Commodities / Oil Companies May 20, 2014 - 10:35 AM GMT

By: Nadia_Simmons

Commodities

In the previous week, crude oil moved higher after pro-Russian separatists in eastern Ukraine voted in favor of self rule in a weekend referendum. These circumstances fueled fears that the conflict may escalate further and trigger more sanctions against Russia, affecting Russian oil shipments. At this point, it’s worth noting that worries over this issue have kept oil prices above the level of $100 in recent weeks. Nevertheless, although the U.S. and the European Union imposed two rounds of sanctions, they didn’t disrupt shipments from Russia. The situation, however, deteriorated slightly as the EU expanded sanctions (targeting two Crimean companies and 13 people to aim at corporations rather than individuals) last Monday. In reaction to this news, Russia reiterated that it could cut off Kiev's natural gas supplies and informed the EU in the following days that it would stop natural-gas deliveries to Ukraine on June 1 unless it receives payments for past-due amounts. Ukraine said it is preparing to pay $4 billion to Gazprom but hopes to negotiate lower prices.


Although these events fueled worries about the potential supply interruptions from the region and pushed light crude above $102 on Friday, oil stocks didn’t follow this increase. Instead, they declined to slightly above the psychological barrier of 1,600. Will the XOI rebound from here in the near term? What is the current technical picture of oil stocks?

Let’s begin with the long-term chart (charts courtesy by http://stockcharts.com).

From this perspective, we see that the situation has improved significantly as the XOI extended gains and successfully broke above the psychological barrier of 1,600 in the previous month. This strong bullish signal triggered further improvement and the oil stock index climbed above 1,630, hitting a fresh 2014 high of 1,638. At this point, it’s worth noting that the RSI reached its highest level since 2011. Although the indicator is not overbought, it seems to us that such high reading in combination with the proximity to the 2008 high of 1,663 may pause further improvement in the coming month.

To see the current situation more clearly, let’s zoom in on our picture and move on to the weekly chart.

As you see on the above chart, the XOI successfully broke above the medium-term resistance line (based on the Sept. 2012, Jan. 2013 and May 2013 highs) in the recent weeks. This strong bullish signal encouraged oil investors to push the buy button, which resulted in an increase above the next psychological barrier of 1,600. As we mentioned earlier, the breakout fueled further improvement and the XOI hit a fresh 2014 high of 1,638.

Although we don’t see any important technical resistance levels that could stop rally in oil stocks, the position of the indicators suggests that the situation is not as bullish as it seems at the first glance. As you see on the weekly chart, there was a negative divergence between the CCI and the XOI at the end of April and also at the beginning of May. Additionally, at the turn of April and May, the Stochastic Oscillator reached its highest level since the beginning of 2013, while the RSI broke above the level of 70. In the previous years (for example, in Sept. 2012, Jan. 2013 and also in Nov. 2013) similar circumstances predicted the trend reversal. Will history repeat itself once again?

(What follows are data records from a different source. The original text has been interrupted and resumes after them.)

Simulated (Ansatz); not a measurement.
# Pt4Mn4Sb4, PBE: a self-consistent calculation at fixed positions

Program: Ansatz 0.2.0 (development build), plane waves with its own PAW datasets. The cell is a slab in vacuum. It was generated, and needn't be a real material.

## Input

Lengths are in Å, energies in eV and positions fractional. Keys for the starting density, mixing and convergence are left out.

Although the XOI reversed and declined to the psychological barrier of 1,600 in the previous week, it still remains above the previously-broken medium-term black line (which serves as support around 1,590 at the moment). Therefore, we think that as long as these important lines remain in play, the space for further declines is limited. However, if the CCI generates a sell signal and Stochastic Oscillator drops below the level of 80, it seems to us that the selling pressure will increase, which may resulted in a breakdown below the above-mentioned support lines and trigger a bigger correction in the following weeks. If this is the case, we think that oil stocks may decline even to around 1,536, where the 38.2% Fibonacci retracement based on the entire Feb.-May rally is.

Having discussed the medium-term outlook, let’s turn to the daily chart.

As we mentioned earlier, the XOI extended gains and successfully broke above the psychological barrier of 1,600, hitting a fresh 2014 high at the end of April. From this perspective, we see that with this upward move, the oil stock index reached the upper line of the rising trend channel, which decelerated further improvement at the beginning of May. Although, the oil stocks index bounced off this major resistance and climbed to a new annual high of 1,638, this improvement was only temporarily and the XOI reversed, declining below the upper blue line.

At this point, some of you may ask: but why? The answer is quite simple - the position of the indicators. At that time, the RSI climbed to its highest level since the beginning of the April. Back then, even lower value of the indicator triggered a correction in the XOI (we saw similar situations in October, November and also in December ). Additionally, the CCI and Stochastic Oscillator were overbought, and there were negative divergences between them and the oil stocks index. Such bearish circumstances suggested that a correction was just around the corner. Therefore, when indicators generated sell signals, the situation has deteriorated and the XOI declined to its nearest support – the psychological barrier of 1,600. What’s next?

On one hand, if it holds, we will see a corrective upswing to around 1,623. However, if it is broken, the next downside target for oil bears will be around 1,590, where the lower border of the blue rising trend channel is.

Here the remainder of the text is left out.